I'm not sure if the T is currently double-berthing trains at Park Street, but I know they have in the past, so that's another variable to consider when estimating future throughput capacity.
 
I'm not sure if the T is currently double-berthing trains at Park Street, but I know they have in the past, so that's another variable to consider when estimating future throughput capacity.
I don't think so? It's quite operationally complex and not super practical if you want the trains to, you know, stay still while people board. This was not a concern in the early 1900s.

What I'm more sure about is that it's not a problem. Government Center operates just fine as a terminus for 2 branches without double-berthing, and the rest of the central subway can handle 3-4 through branches without it either.
 
I'm not sure if the T is currently double-berthing trains at Park Street, but I know they have in the past, so that's another variable to consider when estimating future throughput capacity.
I don't think so? It's quite operationally complex and not super practical if you want the trains to, you know, stay still while people board. This was not a concern in the early 1900s.

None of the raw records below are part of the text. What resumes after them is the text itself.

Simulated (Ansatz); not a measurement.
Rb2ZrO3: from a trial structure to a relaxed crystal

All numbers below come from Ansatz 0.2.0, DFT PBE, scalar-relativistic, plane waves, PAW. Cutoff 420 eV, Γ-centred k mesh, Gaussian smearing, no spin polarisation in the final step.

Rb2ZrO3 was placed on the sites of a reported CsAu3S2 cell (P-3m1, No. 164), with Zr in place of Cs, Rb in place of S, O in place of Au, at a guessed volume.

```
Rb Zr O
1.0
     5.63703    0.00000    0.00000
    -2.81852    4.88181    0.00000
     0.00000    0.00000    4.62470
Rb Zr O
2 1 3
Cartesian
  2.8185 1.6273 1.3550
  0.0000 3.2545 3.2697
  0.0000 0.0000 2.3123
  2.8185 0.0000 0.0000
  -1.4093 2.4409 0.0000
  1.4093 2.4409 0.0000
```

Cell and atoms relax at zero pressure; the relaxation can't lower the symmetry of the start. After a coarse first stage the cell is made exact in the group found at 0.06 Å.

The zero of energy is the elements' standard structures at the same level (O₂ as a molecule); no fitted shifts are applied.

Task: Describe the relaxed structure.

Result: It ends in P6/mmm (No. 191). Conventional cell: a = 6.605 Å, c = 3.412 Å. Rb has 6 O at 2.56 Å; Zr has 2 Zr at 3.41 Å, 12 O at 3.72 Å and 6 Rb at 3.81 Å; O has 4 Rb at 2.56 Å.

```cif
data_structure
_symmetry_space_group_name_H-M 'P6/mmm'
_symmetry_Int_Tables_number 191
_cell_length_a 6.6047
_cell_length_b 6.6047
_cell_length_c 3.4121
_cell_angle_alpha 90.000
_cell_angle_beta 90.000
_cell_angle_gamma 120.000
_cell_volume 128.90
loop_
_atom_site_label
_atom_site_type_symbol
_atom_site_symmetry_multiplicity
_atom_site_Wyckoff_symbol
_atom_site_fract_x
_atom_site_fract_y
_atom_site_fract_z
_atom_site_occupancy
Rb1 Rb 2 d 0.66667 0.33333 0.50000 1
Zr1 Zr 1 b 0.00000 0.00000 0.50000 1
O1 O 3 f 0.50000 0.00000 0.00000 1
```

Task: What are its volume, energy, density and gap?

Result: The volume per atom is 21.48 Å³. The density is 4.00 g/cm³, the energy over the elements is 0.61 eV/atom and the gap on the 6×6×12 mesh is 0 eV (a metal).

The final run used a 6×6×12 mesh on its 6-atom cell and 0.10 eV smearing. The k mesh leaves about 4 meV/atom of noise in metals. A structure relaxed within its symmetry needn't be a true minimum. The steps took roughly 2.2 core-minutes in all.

What I'm more sure about is that it's not a problem. Government Center operates just fine as a terminus for 2 branches without double-berthing, and the rest of the central subway can handle 3-4 through branches without it either.
I do agree with @TheRatmeister that it shouldn't be a problem. The T is already planning for concrete, real-world goals of running 2-car Type 10 hyper trains on today's Green Line, so they'll have to consider the fact that they can't berth two trains on the same platform (even if they do now -- which I think can happen, but am not sure at all and never paid attention to it).